As artificial intelligence applications proliferate across African markets, governments are turning to an unexpected instrument for regulation: existing data protection laws. Rather than waiting for comprehensive AI frameworks that require lengthy legislative processes, countries including Nigeria, Kenya, Angola, and South Africa are embedding AI-specific provisions within their data protection legislation. The approach, described by analysts at the Future of Privacy Forum as a “backdoor” method of AI regulation, has become the defining feature of the continent’s second wave of digital policy reform.
The logic driving this strategy is straightforward. AI systems rely on vast quantities of personal data for training, credit scoring, facial recognition, and automated decision-making. By regulating how that data is collected, processed, and used, governments can exert meaningful control over AI applications without drafting entirely new legal frameworks. This approach has gained traction because data protection laws already exist in most African countries, providing an established regulatory infrastructure that can be expanded rather than built from scratch.
Angola offers the most explicit example of this strategy. Rather than pursuing a standalone AI law, the country is revising its 2011 Personal Data Protection Law to include detailed provisions targeting automated decision-making, credit scoring, and algorithmic transparency. The revisions introduce the right for individuals not to be subjected to decisions based solely on automated processing, particularly where those decisions have legal or significant effects. Companies are required to explain the logic behind algorithmic decisions, and individuals are given the ability to challenge such outcomes—provisions that closely mirror elements of the European Union’s AI Act but are embedded within a data protection framework.

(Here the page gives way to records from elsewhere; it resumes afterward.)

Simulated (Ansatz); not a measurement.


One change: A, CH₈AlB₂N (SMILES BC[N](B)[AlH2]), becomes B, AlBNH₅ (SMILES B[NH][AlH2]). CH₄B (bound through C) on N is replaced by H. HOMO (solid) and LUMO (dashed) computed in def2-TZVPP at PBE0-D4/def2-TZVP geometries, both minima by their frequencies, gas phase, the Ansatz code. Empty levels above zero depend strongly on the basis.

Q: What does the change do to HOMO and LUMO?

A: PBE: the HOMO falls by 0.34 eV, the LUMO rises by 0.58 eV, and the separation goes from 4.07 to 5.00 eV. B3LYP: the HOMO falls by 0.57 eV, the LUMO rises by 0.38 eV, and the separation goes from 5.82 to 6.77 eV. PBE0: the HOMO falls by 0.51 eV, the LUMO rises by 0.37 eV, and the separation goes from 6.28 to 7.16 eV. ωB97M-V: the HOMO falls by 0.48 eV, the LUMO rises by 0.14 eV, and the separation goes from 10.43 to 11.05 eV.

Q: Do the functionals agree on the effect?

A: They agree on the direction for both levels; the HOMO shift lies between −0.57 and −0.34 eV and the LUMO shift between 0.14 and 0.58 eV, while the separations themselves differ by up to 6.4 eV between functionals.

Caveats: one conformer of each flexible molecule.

Other countries are taking less explicit but equally consequential steps. Nigeria is exploring the regulation of social media platforms and developers within its data protection framework, while Kenya is tightening requirements for data controllers and processors in ways that directly constrain how AI systems operate. Botswana repealed and replaced its 2018 Data Protection Act in 2024 with an updated version introducing clearer rules on regulatory independence and mandating data protection impact assessments. These reforms reflect a recognition that first-generation data protection laws, introduced between 2010 and 2018, were often too vague to enforce effectively against sophisticated AI systems.
The urgency behind these reforms is grounded in real-world harm. A July 2025 study that audited ten credit-scoring algorithms across Nigeria, Kenya, and South Africa found consistent bias against women-led small businesses. In Nigeria, one major digital lender used training data that resulted in a 23 per cent lower loan approval rate for women, despite women demonstrating a 17 per cent better repayment record than men. For policymakers, this represents not merely a privacy concern but a fundamental accountability challenge. Data protection law has become the most readily available tool to address it.
Enforcement capacity remains uneven. Mercy King’Ori, who leads the Future of Privacy Forum’s Africa office from Nairobi, noted that institutional maturity among regulators remains a constraint. Yet enforcement is picking up. In July 2025, Nigeria’s National Data Protection Commission fined Multichoice ₦766 million for unlawful data transfers and intrusive data processing affecting both subscribers and non-subscribers. In Kenya, the Office of the Data Protection Commissioner fined a school KSh 4.55 million for publishing images of minors without parental consent, the largest penalty imposed on an educational institution in the country.
Underlying these reforms is a deeper question about data sovereignty. As global technology companies dominate AI development, African countries are increasingly concerned that their data will be extracted, processed offshore, and used to train systems that do not reflect local contexts. King’Ori explained that sovereignty does not necessarily mean isolation; rather, it involves identifying certain forms of data that should remain within borders for legal reasons. Countries such as Algeria are experimenting with data classification systems to manage the balance between national control and cross-border flows.
The patchwork nature of these regulations presents challenges for cross-border trade under initiatives such as the African Continental Free Trade Area. The African Union’s Data Policy Framework, updated in 2025 and 2026, provides a blueprint for building interoperable data systems, and the AfCFTA Digital Trade Protocol requires member states to align national laws to a common standard within five years of ratification. However, national interests continue to dominate, creating a fragmented regulatory landscape that businesses must navigate.
Standalone AI laws are already in motion. Kenya’s Artificial Intelligence Bill was formally introduced in the Senate on February 19, 2026, and South Africa is in active discussion. More are likely to follow. Yet for now, data protection remains the primary instrument, and not simply by default. Angola’s restrictions on data scraping, Ghana’s proposal to treat personal data as property, and Nigeria’s open-source large language model trained on five low-resource Nigerian languages all point to a more deliberate process: African governments are not copying global models; they are testing their own. As King’Ori noted, if the continent were not moving in the right direction, its laws would be static. Instead, they are dynamic.